Mayor Bill de Blasio: You’re seeing something right here at the border that you haven’t seen enough of, a gathering of leaders who look like America, Republican and Democrat alike in common cause.

Even in this moment of crisis, there’s some seeds of hope here because all of us believe that change is needed and all of us want to be part of that solution, and we can talk to each other and we can hear each other.

Mayor Margo is right. I thank him and everyone for being here because the change has to happen on the ground in this country. It has to happen in the hearts of Americans and it has to happen because leaders decide we won’t tolerate an inhumane situation anymore. So, you’re looking at some bipartisanship right now. You’re looking at some purpose. We came here to tell the American people there is that hope.

Let’s be honest that the pain that brought us here, the pain of knowing that children were taken from their mothers, the pain of knowing that they don’t know – those kids don’t know when they will see their parents again – the pain of knowing our government will not tell us the truth. 

We’re going to go over there, all together, representing cities from all over this country and we fully expect, tragically – we fully expect to not be told the truth, we fully expect to be turned away the way senators and congressmen have been turned away just trying to get the honest truth about what’s happening to these children just as all of you have been doing.

It’s painful for all of us who believe in America and believe in democracy. It’s painful that I had to find out in my own city yesterday – I walked into a center, a social service center in East Harlem, to find that 239 children, who were taken from their parents under the family separation policy, had been sent 2,000 miles away and they don’t know when they’re going to see their parents again.

I walked into a classroom – almost 40 young children from Guatemala trying somehow to find some normalcy, their teachers trying to help them. These kids have been traumatized. These kids are suffering physically and mentally.

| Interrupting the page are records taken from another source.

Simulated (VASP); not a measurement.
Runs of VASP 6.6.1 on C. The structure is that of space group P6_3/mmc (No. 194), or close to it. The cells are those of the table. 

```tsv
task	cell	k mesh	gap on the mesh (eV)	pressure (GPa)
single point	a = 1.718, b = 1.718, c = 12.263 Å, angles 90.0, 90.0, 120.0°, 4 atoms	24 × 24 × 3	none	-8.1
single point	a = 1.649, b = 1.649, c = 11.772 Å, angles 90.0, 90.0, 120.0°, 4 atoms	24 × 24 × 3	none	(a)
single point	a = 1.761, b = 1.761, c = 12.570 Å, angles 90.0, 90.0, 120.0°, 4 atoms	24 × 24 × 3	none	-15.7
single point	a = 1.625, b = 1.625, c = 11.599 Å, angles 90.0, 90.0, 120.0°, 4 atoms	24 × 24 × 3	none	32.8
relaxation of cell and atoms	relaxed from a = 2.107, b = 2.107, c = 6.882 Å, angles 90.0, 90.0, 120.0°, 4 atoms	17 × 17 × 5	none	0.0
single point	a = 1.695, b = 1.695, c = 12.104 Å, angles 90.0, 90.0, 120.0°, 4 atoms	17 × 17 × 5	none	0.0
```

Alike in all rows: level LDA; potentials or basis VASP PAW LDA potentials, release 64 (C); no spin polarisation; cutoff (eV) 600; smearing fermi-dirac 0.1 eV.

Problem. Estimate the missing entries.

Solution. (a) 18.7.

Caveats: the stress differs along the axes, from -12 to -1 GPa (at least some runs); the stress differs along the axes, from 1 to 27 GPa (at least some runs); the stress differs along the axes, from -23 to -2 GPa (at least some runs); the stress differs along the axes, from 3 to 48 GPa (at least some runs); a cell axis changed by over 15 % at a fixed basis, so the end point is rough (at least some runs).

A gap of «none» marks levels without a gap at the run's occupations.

A young boy named Eddie, nine years old from Honduras, taken from his mom at Eagle Pass, Texas, put on a bus to travel 2,000 miles to New York City. Think of how broken that is and our government didn't even tell us it was happening. But I’ll finish on a point of hope because there are those moments when you can feel the dams breaking and the change is coming. And what you see around you is an indication of that.

The President retreated today, has not solved the problem. We’re all saying that. Zero tolerance still exists. That’s breaking an American tradition of respecting people fleeing oppression. The families are not reunified. We don’t know when they’ll be. We’re going to fight for that but the hope is that people are demanding a change and it cannot be ignored. And if it won’t happen in Washington, we will make it happen.